Today I led my first Artful Adventures tour. Having only observed one tour a few weeks ago I was a bit nervous- what if I get lost around the museum? What if they laugh at me? What if they suddenly realize there’s more of them than me and they decide to mutiny? What if I sudennly forget my own name and consequently everything else I had planned to say?
The good news, is that as new humans, preschoolers are still mastering concepts like “speech” and “walking” and “what we do and do not put in our mouths” and as such haven’t had time to learn “Cool” “Uncool” or “Unprepared Dork.” Before we got past the rules I found myself with small people hanging on my every word and limb.
There was one cloud over the day, but rather than just talk about it to you, internet, I’ll just go ahead and address the problem directly.
Dear Adults (not just those I met today, but any one else who claims the title);
Thank you for being responsible. Seriously, someone needs to think about inside voices and when to use them and I sure don’t want to- so thanks. I also appreciate your trying to help make the tour successful via controlling your kids, reminding them to be quiet, not stomp and put on the appropriate anatomy (listening ears and the like). I think you might be a bit confused, however, as to what we were trying to do today/ So if it’s okay, I’d like to clear a few things up for you about what it is we try to do at Artful Adventures.

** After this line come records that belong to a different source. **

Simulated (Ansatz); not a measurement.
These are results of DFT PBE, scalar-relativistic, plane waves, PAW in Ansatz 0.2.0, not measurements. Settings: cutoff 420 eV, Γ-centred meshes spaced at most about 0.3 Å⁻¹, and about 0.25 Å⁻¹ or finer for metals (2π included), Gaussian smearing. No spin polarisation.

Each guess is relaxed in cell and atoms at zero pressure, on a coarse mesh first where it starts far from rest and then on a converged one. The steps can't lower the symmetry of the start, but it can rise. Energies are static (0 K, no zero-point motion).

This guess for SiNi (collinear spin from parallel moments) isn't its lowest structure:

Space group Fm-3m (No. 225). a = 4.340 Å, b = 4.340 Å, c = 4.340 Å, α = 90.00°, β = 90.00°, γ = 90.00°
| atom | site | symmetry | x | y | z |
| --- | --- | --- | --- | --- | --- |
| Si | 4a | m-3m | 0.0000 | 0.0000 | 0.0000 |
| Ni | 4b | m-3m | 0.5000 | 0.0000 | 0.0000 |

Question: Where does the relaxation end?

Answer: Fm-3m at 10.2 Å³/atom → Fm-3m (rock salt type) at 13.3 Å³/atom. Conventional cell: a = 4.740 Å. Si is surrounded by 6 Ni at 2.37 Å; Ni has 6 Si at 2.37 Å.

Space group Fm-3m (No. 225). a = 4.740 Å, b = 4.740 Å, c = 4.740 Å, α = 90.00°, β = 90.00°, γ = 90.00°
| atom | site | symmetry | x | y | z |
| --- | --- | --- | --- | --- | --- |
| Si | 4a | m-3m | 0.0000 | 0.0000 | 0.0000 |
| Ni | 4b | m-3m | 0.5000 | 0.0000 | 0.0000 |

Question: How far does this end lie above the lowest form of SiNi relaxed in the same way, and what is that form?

First of all, and this is the most important thing, we want to imagine. And we want your kids to imagine with us. We want to play and be silly. Sometimes when we’re trying to do these things, kids get loud and sometimes, even rowdy. True, there are times and places in the Real World where being loud and rowdy is Not Appropriate. Learning to be Appropriate, however, is much easier than learning how to be outrageous, so in our tours we like to focus on the latter. When we see who can walk through the gallery with the big big biggest steps we can, for example, sometimes those of us not quite used to walking at all take the big big biggest stomps we can. And that’s okay. Being silly like this is not only okay, it’s vital. Did you know that “active play selectively stimulates brain derived neurotrophic factor (which stimulates nerve growth) in the amygdala (where emotions get processed) and the dorsolateral prefrontal cortex (where executive decisions are processed.”?* Now you do.
I understand though, how you might’ve been confused today. We were in a museum, and most people do think of museums as Serious and Important cultural centers for reflection and academia. But, since you guys tried your best to be helpful, misguided though you may have been, I’m going to tell you a secret- Are you ready? Listening ears on?Okay-
Museums are fun. Seriously. They are seriously fun places.
If you think it’s fun to stroll thoughtfully, arms behind backs, nodding and humming insightfully at all the Art- you can do that! Does the art instead make you want to jump up and down because it’s so great? Does it make you want to stop the first person you see so you can tell them how awful it is and just how ANGRY it makes you? Both are also valid responses! It’s hard to learn this when you’ve already grown up with the idea that learning = boring and serious, so we’re trying to give your kids the truth early.
True, you might not have known all this (a lot of adults don’t), so it’s okay this time.